Re: call_function_many: fix list delete vs add race

From: Linus Torvalds
Date: Tue Feb 01 2011 - 00:47:40 EST


On Tue, Feb 1, 2011 at 2:45 PM, Paul E. McKenney
<paulmck@xxxxxxxxxxxxxxxxxx> wrote:
> On Tue, Feb 01, 2011 at 12:43:56PM +1000, Linus Torvalds wrote:
>>
>> That said, I do think that if your memory ordering is much weaker than
>> x86, you are going to see bugs that most testers don't see, and it
>> simply might not be worth it.
>
> IBM's CPUs do split the difference, with s390 having somewhat stronger
> ordering than x86, and with powerpc being rather weaker

I'm not talking about memory ordering as done by the cpu, but as done
by the spinlock operations. They can be arbitrarily strong, even if
the CPU architecture itself might be weakly ordered.

So what I suggest is that even if you have a CPU that can implement
acquire/release operations on the locks, you should at least think
about making a lock/unlock sequence be at least a full memory barrier,
simply because it is on x86.

And on at least alpha, with its famously weak memory ordering, you
actually have to do that, because the weak memory ordering of the
normal memory operations are coupled with rather bad memory ordering
primitives.

So on alpha, both LOCK and UNLOCK are full memory barriers
_individually_, not even paired. So despite being known for being
weakly ordered, alpha is actually the MOST STRONGLY ordered of all
when it comes to spinlock primitives, and doesn't have any notion at
all of "inside" vs "outside" the lock or anything like that. A
spinlock/unlock sequence contains TWO full memory barriers, not just
one.

So "weak memory ordering" in no way means "weak lock ordering". Quite
often it means the reverse. POWER, as you say, has weak memory
ordering on the actual memory ops (like alpha), but like alpha has
traditionally really quite crappy and bad synchronization primitives.

So don't confuse the two. When talking about spinlocks, don't confuse
the memory ordering for non-locked operations with the memory ordering
for the locks themselves. The two are totally independent, and often
weak ordering on the normal memory operations actually is associated
with just total idiotic crap on the synchronization primitives. Most
of them were designed when threading and locking wasn't seen as a big
issue, and before people understood that serialization is a big deal.

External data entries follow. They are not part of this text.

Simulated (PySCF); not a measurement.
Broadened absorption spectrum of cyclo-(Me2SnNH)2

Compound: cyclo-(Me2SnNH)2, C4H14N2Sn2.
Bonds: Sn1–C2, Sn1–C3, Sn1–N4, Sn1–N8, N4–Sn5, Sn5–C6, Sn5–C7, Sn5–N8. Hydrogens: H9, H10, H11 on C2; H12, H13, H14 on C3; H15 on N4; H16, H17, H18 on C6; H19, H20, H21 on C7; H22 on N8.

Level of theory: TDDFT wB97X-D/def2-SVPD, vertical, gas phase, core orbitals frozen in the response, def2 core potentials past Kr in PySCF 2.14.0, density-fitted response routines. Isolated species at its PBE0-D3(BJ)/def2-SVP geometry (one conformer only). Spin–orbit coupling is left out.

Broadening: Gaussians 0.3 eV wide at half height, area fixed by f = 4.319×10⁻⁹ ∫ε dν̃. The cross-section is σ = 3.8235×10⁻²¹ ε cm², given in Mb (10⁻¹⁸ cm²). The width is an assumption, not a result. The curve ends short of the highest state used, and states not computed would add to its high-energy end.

(You can tell how ia64 was designed later, for example, by looking at
its fancy serialization primitives.)

Quite frankly, the POWER case is made worse by the fact that the
synchronization primitives have this total confusion about "pipeline"
synchronization due to historical implementation oddities etc. Talk
about crazy. The whole "isync" vs "sync" vs "lwsync" thing is just an
embarrassment. But this is, after all, a company that ran out of
vowels in instruction naming, so I guess their misleading and confused
naming for memory ordering is just par for the course.